The Swiss National Bank becomes the first central bank to cut interest rates

The Swiss National Bank surprised the markets on Thursday with an interest rate cut. It is the first major central bank to take this step, considering that the fight against inflation "was effective".

The Swiss National Bank announced an interest rate cut on Thursday, which surprised most analysts. It is the first major central bank to take this step, ahead of the ECB and the US Federal Reserve, and the decision is due to the fact that, in the central bank's assessment, the fight against inflation in recent years "was effective".
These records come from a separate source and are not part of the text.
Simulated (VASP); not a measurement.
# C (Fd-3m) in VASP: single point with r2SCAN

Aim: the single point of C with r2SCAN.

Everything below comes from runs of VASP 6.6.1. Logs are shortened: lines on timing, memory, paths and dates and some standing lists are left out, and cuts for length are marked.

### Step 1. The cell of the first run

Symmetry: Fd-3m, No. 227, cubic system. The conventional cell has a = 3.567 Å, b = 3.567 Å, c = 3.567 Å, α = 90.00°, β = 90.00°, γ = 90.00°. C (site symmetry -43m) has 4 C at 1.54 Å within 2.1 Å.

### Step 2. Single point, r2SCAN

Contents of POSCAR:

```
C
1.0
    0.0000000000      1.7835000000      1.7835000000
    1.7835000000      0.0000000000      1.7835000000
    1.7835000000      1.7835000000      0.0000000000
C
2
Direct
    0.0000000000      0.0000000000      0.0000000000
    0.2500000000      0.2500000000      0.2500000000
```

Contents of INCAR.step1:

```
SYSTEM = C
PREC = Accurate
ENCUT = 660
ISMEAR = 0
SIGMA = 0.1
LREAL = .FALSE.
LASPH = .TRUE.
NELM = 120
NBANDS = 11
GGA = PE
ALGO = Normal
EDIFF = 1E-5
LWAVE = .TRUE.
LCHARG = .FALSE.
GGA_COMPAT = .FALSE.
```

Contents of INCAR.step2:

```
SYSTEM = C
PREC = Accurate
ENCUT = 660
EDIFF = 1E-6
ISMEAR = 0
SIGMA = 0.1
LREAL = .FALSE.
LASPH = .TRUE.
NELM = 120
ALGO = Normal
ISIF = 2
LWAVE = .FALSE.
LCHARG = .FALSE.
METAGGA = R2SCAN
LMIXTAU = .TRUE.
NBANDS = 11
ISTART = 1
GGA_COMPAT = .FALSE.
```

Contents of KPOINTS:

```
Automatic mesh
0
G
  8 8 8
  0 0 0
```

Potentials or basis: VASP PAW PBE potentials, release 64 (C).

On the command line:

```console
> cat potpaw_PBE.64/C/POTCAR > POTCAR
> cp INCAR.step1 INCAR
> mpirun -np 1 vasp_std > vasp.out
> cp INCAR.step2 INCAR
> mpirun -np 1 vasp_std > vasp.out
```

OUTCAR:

The vast majority of analysts following the Swiss National Bank's policy anticipated that, at the monetary policy meeting scheduled for Thursday, the central bank would keep interest rates unchanged, but this expectation was not confirmed. The reference rate (for refinancing operations in the financial sector) was lowered by 25 basis points to 1.50%, and the deposit rate (which remunerates the central bank's liquidity surpluses) was also reduced to 1.50%.

It was the first time in nine years that the Swiss National Bank cut interest rates, and this decision comes after inflation in the country fell to 1.2% in February – the ninth consecutive month of price deceleration, with prices rising well within the central bank's target range of 0% to 2%.

"This monetary policy loosening became possible because the fight against inflation, which marked the last two and a half years, was effective," the central bank said in a statement quoted by Reuters. The interest rate cut will also have the welcome effect of boosting economic activity, according to the central bank.